Open alam-botify opened 3 years ago
The code avaliable on this repository is made only for speaker identification task, speaker verification is out of scope of this project.
The d_vector you are talking about is the vector with the probabilities for each class on the dataset.
The current model is less than 12mb, but the speed will rely on the hardware you will use. To see more details about the model you can check our paper (https://arxiv.org/pdf/2004.00132.pdf)
ok, I got it. It will work for speaker recognition task.
sorry my bad I take it wrong as d_vector.
I wrote a script for computing d_vector based on sincnet compute_d_vector for AM-Mobilenet1D. Here is the link of it: https://drive.google.com/file/d/1mTZYXJ8gjd2ICIjLvd31ovdCNs5qjZRb/view?usp=sharing
can you please check the above script.
Correct me if I am wrong: As I know class_lay[-1] = 462 which is nothing but the number of classes (speakers).
when I change d_vector_dim to any other value than class_lay[-1] I got this error:
File "compute_d_vector_AM-Mobilenet1D.py", line 168, in
So if my approach is correct to compute d_vector how can I change this dimension size or do I need to train model for that number of classes (say 128).
Thanks.
It only makes sense to change the tensor size if you are working with a different dataset with a different number of classes. In this case you would have to change it by setting the new number of classes on the cfg file 'class_lay' parameter.
Hi,
I am trying to find the d_vector for speaker diarization or speaker verification task using the AM-MobileNet1D model.
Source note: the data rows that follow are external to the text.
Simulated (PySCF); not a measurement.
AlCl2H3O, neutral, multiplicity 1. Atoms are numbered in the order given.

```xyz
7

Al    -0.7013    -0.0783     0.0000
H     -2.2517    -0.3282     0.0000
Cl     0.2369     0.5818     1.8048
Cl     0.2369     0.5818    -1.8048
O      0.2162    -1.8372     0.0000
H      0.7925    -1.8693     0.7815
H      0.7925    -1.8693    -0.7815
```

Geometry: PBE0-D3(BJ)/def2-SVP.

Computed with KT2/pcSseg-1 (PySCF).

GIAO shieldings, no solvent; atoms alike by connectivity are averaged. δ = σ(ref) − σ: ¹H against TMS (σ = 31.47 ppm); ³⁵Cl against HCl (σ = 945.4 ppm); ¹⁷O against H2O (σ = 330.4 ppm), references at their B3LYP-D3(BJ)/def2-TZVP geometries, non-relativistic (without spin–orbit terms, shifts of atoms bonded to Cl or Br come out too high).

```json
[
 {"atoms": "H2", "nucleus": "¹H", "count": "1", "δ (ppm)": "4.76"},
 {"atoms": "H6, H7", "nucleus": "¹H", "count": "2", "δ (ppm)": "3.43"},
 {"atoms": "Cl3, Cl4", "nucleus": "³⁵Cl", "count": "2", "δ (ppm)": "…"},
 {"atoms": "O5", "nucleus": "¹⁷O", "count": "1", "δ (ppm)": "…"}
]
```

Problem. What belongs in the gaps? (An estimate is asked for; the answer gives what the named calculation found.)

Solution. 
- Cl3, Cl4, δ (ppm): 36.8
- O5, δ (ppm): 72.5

I have modified my previous inference script to compute the d_vector of test audio chunks.
here is the link for d_vector computation: https://drive.google.com/file/d/1VOot_amZdV7bt2ZZU0puWn9i6dkQKz-1/view?usp=sharing
My questions are:
I am getting a d_vector of size [462] which is nothing but class_lay[-1] so how can I get a d_vector of size 128 or 256 or 512 of whatever dimension we want?
I want to test this model on mobile devices for speaker recognition and speaker diarization, can you suggest how is it feasible in speed and accuracy on a mobile device?
Thanks